I think the commenter who mentioned syntax is on to something. If I write this

    fn my_big_subroutine(ma: Option<isize>, mb: Option<isize>) -> Option<bool> {
        match (ma, mb) {
            (Some(a), Some(b)) => Some(a > b),
            (_, _) => None,
        }
    }
it’s clearer to me what the intent is. I’m not sure why the other syntax is so hard for me but it feels hard to understand for some reason.
The `do` block I showed is more like this:

    fn my_big_subroutine(ma: Option<isize>, mb: Option<isize>) -> Option<bool> {
        match (ma) {
            (Some(a)) => 
              match (mb) {
                (Some(b)) => Some(a > b),
                _ => None
              }
            (_) => None,
        }
    }
Which in this case is equivalent in this example, however I'm trying to stress the sequencing. Imagine `mb` had some very expensive computation in it, then it will remain an unevaluated thunk if we shortcircuit on `ma`.

> it’s clearer to me what the intent is. I’m not sure why the other syntax is so hard for me but it feels hard to understand for some reason.

We can write `myBigSubroutine` with case matching:

    case ma of
      Nothing -> Nothing
      Just a ->
        case mb of
          Nothing -> Nothing
          Just b -> Just (a > b)
In fact, the `do` notation version desugars to something equivalent to this snippet.

The motivation for using the `Monad` instance (and thus `do` notation), is that it allows us to be polymorphic over the effect described by `>>=` (and thus `do`).

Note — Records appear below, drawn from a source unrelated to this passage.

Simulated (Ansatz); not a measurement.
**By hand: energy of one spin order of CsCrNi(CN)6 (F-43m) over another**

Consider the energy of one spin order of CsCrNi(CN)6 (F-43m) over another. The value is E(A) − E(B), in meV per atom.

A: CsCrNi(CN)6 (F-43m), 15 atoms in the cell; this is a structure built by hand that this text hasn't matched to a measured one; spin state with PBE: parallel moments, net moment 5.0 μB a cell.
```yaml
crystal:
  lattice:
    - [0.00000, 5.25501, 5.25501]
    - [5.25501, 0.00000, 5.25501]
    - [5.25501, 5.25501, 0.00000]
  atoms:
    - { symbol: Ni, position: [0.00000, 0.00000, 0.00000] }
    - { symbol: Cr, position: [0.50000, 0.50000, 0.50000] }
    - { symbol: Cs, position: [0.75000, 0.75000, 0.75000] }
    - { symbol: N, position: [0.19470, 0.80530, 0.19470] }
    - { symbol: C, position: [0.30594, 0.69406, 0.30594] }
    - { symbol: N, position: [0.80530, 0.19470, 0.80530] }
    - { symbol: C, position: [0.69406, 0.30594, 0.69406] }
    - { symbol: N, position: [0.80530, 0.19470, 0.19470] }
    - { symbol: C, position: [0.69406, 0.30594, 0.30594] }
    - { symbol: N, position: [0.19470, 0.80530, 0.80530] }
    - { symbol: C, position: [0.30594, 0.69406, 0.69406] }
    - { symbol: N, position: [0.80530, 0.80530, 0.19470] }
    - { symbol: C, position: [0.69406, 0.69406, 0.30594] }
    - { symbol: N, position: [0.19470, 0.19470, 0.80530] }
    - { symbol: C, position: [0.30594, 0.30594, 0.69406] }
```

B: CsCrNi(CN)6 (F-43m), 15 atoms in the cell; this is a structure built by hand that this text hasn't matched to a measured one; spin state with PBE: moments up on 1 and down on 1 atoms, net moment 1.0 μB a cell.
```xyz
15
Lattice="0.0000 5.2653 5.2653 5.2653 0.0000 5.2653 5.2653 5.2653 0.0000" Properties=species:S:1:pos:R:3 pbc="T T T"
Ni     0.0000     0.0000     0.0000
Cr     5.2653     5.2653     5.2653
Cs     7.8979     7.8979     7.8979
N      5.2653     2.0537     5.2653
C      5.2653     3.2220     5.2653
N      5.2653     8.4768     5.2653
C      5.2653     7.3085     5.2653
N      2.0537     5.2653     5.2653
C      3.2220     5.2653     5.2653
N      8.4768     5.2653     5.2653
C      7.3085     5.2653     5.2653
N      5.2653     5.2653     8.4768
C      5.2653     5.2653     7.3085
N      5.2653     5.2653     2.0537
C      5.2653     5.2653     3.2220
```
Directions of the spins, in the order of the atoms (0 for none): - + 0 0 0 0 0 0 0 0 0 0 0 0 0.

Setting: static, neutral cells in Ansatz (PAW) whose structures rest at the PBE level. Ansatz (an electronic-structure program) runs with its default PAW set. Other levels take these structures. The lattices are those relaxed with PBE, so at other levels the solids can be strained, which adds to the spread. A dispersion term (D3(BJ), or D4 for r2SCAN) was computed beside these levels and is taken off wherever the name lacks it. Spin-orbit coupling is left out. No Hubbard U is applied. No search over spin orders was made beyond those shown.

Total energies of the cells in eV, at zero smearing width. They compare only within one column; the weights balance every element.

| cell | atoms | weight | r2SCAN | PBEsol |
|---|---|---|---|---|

This lets us have a customized version of sequencing computations specialized to whatever "effect" we need, not just casing on optional values.

> `ma` must be evaluated before `mb`

No - either one can be evaluated first, with the other being short-circuited. If you swap the order of those lines, the function is exactly the same (in terms of inputs and outputs, at least).

This `do` syntax desugars to binds like:

    ma >>= \a -> mb >>= \b -> return (a > b)
We can then inline the definition of `>>=` and `return` to get:

    case ma of
      Nothing -> Nothing
      Just a ->
        case mb of
          Nothing -> Nothing
          Just b -> Just (a > b)
Imagine that `mb` is actually a really expensive computation that we don't want to perform unless `ma` returns a value. Sequencing our case statements in this way allows us to do that. `mb` will remain an unevaluated thunk until `ma` evaluates to a `Just a` value.
monads help solve the problem of sequential computation in Haskell

It probably confuses people because this is a problem haskell created for itself.

F# calls them Computation Expressions which is far more approachable imo
That sounds almost as vague to me as “object” does in OOP. Don’t non-monadic functions also consist of expressions that describe computations?
Everything is vague. Hell, Haskell functions are not really functions in the mathematical sense.
To me, “computation expression” is significantly more vague than “function” is in Haskell. “Seq” as was suggested by someone else here seems clearer. But I would genuinely be happy to understand the F# point of view on this better.
> Given that a monad is an interface for sequential computation

And what the hell is an interface for sequential computation? I think I understand what these Maybe types are and what they accomplish but "interface for sequential computation" sounds a lot like those buzzwords people mix together that could mean anything.

It's an API for ensuring work gets done in a specified order.

Like opening the jar before sticking a knife into the peanut butter.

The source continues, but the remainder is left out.